Liz Truss made her remarks about having been hobbled by transgender and environmental activists in the civil service at a US event also attended by controversial rightwing figures, it has emerged.
The former prime minister was criticised over the weekend when she told the Conservative Political Action Conference (CPAC) in Maryland she had been thwarted during her 45-day term in office by a small cabal within Whitehall.
It has now emerged that the roundtable event was also attended by a number of well-known figures from the fringes of global conservatism. They included Tommy Tuberville, a US senator who once refused to say white nationalists were racist, Hiroaki “Jay” Aeba, a representative of a conservative Japanese cult, and two allies of the Hungarian prime minister, Viktor Orbán.
The revelations have intensified calls for the prime minister, Rishi Sunak, to remove the Tory whip from Truss, who is already under fire for not criticising Steve Bannon during a separate CPAC event during which the former Trump adviser called the far-right figure Tommy Robinson (whose real name is Stephen Yaxley-Lennon) a “hero”.
Jonathan Ashworth, a shadow CabinetOffice minister, said: “It is anyone’s guess what Liz Truss thinks she is up to, but we now know that she is spending her time hanging out with a bizarre cast-list of far-right characters, while spreading conspiracy theories and refusing to challenge the idea Tommy Robinson is a ‘hero’.
“That Rishi Sunak still hasn’t withdrawn the Tory whip from his predecessor shows how weak he is. By allowing her to bring these divisive, deluded and dangerous views into mainstream British politics, the Tory party is poisoning public discourse.”
A spokesperson for Truss did not respond to a request for comment.
Truss’s trip to CPAC – one of several visits she has made to the US since leaving office just over a year ago – has caused problems for her in the UK. She has faced criticism for appearing on a platform with Bannon, a far-right strategist, and for alleging that she had to resign because of a plot by the “deep state”.
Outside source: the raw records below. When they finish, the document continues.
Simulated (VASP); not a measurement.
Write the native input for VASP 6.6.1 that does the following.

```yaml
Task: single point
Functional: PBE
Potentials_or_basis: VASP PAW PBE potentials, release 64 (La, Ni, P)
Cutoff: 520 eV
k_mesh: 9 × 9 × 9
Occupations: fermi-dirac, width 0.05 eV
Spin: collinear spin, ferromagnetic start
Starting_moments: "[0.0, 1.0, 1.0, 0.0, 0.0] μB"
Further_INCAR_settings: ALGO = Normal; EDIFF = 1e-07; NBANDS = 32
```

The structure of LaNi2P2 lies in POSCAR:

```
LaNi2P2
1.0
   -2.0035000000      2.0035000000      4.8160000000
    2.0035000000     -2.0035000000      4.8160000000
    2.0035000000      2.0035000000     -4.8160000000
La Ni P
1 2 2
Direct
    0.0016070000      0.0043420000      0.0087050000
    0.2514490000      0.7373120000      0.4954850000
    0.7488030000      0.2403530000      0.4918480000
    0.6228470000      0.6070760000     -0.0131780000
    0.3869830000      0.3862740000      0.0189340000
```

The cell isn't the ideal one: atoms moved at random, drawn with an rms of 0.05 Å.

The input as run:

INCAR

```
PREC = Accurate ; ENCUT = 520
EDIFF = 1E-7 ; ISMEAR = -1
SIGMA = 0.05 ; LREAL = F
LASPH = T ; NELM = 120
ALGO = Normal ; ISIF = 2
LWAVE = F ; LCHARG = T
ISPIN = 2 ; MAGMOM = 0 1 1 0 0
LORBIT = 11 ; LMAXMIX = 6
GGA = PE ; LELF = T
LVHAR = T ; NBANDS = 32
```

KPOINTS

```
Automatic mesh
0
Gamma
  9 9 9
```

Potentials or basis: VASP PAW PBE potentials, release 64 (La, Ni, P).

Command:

Her comments at the conference’s international summit were particularly controversial, where she told attenders: “People are joining the civil service who are essentially activists. They might be trans activists, they might be environmental extremists, but they are now having a voice within the civil service in a way I don’t think was true 30 or 40 years ago.”
Video footage of the event shows Truss spoke after Nigel Farage, indicating the greater celebrity status of the former Ukip leader on the American right. Other speakers included Miklós Szánthó, the director of a rightwing thinktank in Hungary with close ties to Orbán, and Szabolcs Takács, the Hungarian ambassador to the US.
The event was also addressed by Jay Aeba, a prominent Japanese conservative and representative of the Happy Science movement, whose followers regard their leader as the incarnation of a supreme being from Venus.
In the audience was Tuberville, the US senator, who when asked during an interview last year whether white supremacists were racist, replied: “Well that’s your opinion.”